So how fallible does Bhaskar think his theory of ontology is, and for what reasons, according to E-V and Hartwig? Does Bhaskar believe, for example, that perhaps experimentation could after all be coherently understood against a background of Humean regularity assumptions? Plainly not; that is the whole point of his argument, to rule out that possibility. And he seeks to rule it out by offering philosophical arguments to establish the point. To take a fairly random example from RTS:
However if deducibility is the only criterion for explanation and the source of the surplus-element is its explanation there will be an infinite number of surplus-elements for any statement. Hence any statement can be said to be law-like on an infinite number of grounds. Deducibility alone cannot explicate the distinction between necessary and accidental or nomic and non-nomic universals. (kl 3018)This is plainly a purely philosophical (logical) argument; it is reductio ad adsurdum. And Bhaskar plainly believes it presents an insurmountable barrier to the Humean; or in other words, it establishes the necessity of the anti-Humean position on this particular point. So the idea that Bhaskar applies a warning label at various points (“knowledge is fallible”) doesn’t resolve the issue of whether he attributes too much weight to the power of philosophical arguments to resolve ontological issues.
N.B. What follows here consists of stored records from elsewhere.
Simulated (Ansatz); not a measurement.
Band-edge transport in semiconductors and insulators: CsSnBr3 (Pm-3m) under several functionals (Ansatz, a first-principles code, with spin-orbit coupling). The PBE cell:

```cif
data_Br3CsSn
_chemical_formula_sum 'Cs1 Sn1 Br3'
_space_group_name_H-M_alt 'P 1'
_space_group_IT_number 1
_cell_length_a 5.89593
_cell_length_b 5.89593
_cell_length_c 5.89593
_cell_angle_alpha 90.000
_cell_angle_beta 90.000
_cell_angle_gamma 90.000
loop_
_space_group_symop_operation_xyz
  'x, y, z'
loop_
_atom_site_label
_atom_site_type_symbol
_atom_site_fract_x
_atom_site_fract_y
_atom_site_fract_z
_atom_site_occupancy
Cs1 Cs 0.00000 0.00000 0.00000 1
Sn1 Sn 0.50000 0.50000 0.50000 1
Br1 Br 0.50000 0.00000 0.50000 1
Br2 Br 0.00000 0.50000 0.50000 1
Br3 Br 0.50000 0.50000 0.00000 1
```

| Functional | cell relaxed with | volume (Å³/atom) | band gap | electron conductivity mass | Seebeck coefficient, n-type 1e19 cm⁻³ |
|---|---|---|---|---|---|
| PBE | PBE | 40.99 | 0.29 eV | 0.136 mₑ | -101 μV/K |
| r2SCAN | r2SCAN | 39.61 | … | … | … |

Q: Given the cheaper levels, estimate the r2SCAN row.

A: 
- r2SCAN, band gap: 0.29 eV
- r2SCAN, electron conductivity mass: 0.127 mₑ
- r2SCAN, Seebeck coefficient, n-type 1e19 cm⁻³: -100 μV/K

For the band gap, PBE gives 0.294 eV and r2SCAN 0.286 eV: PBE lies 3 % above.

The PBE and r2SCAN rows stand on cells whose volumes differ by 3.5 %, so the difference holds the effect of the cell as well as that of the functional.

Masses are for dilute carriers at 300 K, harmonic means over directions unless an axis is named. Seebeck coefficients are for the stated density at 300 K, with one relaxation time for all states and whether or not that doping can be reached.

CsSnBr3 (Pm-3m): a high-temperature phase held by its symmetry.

Hartwig provides useful clarification by summarizing the logic of a transcendental argument. The argument form itself is deductively valid and trivial, essentially modus ponens. So we can be completely certain that if the premises are true then the conclusion is true. That is not where the philosophy comes in. Rather, the heavy lifting for the transcendental argument is in establishing the major premise. What kind of argument is needed in order to establish an "only-if" statement? Take the Kantian version: [only if the world is spatio-temporally-causally structured] then [empirical experience is possible]. We can offer strong philosophical reasons for believing that empirical experience is possible. But how do we get the "only-if" assertion? How do we know that there is no other form of structure that could give unity to empirical experience? How do we know that a degraded spatio-temporal-causal ordering would not nonetheless admit of empirical experience? (Things sometimes result from anomaly and show up discontinuously in unexpected places; how do we know that such a slightly disorderly world could not support empirical experience?) In other words, why should we have confidence in Kant's (or Bhaskar's) assertion of the major premise: [only if X] then Y?
In fact, Strawson's critique of Kant's argument in The Bounds of Sense is precisely that Kant errs in maintaining that spatiotemporal order is necessary for the possibility of empirical experience; he constructs a hypothetical world in which experience is ordered auditorially but not spatially ordered and argues that this is a perfectly coherent basis for ordinary empirical experience.
And this is where the Cruickshank-like argument comes in strongly: Bhaskar’s arguments for the “only-if” statements upon which critical realism depends are: interesting, skillful, determined — and far short of deductively or rationally conclusive.
If Bhaskar is thought to embrace fallibilism to this extent: that his whole construction of the ontological prerequisites of experimentation may be in error; then indeed he is a fallibilist theorist. Ruth Groff indicates that in her opinion this is a possibility: "Bhaskar may or may not be correct, either about what the implicit ontology of the activity of experimentation is, or about whether or not it is consistent with the explicit ontology of Humeanism and Kantianism." But nothing in RTS makes me think that Bhaskar believes this particular form of corrigibility. E-V raises that possibility above ("What is necessary is that IF science occurs THEN the world must be such that science is possible and/or intelligible"). But this is virtually vacuous; it only becomes an ontological statement when one gives arguments about how the world must be. E-V, Hartwig, and Groff are the experts; but when I pick up the thread of A Realist Theory of Science at almost any point, I find Bhaskar making very confident statements about how the world must be, based on the philosophical arguments that he constructs.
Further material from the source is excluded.